In recent years, Securus has been branching out into other revenue pools in the prison-industrial-complex. One new area of operations has been video visiting. Typical video visitation contracts charge loved ones a dollar a minute to have what is essentially a Skype session with a person inside a jail. Moreover, many Securus video contracts mandate that the jails ban face-to-face visits to generate more money for the video system. However, its plans to impose a system to eliminate face-to-face visits in Dallas County, Texas, earlier this year were blocked through a national mobilization lead by the Campaign for Prison Phone Justice.

More recently, Securus bought up controlling interest in STOP, a major provider of electronic monitoring services in the United States, another future income stream. While a host of suppliers have found prisons and jails to be a unique niche, perhaps none has adapted to the new marketplace as masterfully as Bob Barker Industries.

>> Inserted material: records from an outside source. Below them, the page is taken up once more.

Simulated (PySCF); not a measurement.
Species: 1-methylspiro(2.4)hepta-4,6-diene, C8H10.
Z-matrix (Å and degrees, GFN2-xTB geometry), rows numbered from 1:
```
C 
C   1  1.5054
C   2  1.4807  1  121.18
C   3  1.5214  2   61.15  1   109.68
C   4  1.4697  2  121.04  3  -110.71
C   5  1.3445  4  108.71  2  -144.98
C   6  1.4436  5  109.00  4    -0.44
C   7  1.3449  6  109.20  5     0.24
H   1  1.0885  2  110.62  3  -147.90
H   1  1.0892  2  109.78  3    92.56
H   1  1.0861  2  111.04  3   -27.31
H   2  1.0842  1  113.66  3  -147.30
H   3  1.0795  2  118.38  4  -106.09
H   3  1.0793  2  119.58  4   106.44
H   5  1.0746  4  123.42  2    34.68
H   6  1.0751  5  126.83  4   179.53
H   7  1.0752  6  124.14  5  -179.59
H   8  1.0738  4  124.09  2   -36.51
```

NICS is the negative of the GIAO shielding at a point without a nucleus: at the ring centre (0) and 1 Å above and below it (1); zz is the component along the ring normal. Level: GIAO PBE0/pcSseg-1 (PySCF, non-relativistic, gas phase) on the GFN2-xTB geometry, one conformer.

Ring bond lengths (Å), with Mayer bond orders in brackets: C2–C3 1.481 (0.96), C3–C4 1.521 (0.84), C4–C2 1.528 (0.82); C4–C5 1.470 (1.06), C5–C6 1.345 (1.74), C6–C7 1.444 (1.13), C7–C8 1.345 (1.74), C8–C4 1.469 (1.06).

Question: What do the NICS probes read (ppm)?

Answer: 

Founded in the s and now based in Fuquay-Varina, North Carolina, Bob Barker no connection to the former TV game show host produces a wide range of goods for prisoners and prison staff. Brendan Kateon of RCT Alabama LLC, the company seeking to finance development of the project though the bond issue, told the commission that he expects the project to employ 55 to 60 people.

When built, the plant will reduce tires to raw materials such as steel and crumb rubber.

Behind Bars 2: South Cotabato Jail, Philippines - The World’s Toughest Prisons - Prison Documentary

Sign in. Log into your account. Password recovery. Business Alabama Magazine. The state comptroller, Edward V. Regan, a Republican, said that Cuomo was defying the wishes of the electorate, which had voted not to spend money on prisons, and that his financing scheme was costly and improper.

Jail & Prison Construction

Bonds issued by the Urban Development Corporation carried a higher rate of interest than the state's general-issue bonds. Legally the state's new prisons were owned by the Urban Development Corporation and leased to the Department of Corrections. In order to buy the prison, the corporation had to issue more bonds. The New York prison boom was a source of embarrassment for Mario Cuomo. At times he publicly called it "stupid," an immoral waste of scarce state monies, an obligation forced on him by the dictates of the law. But it was also a source of political capital.

Cuomo strongly opposed the death penalty, and building new prisons shielded him from Republican charges of being soft on crime.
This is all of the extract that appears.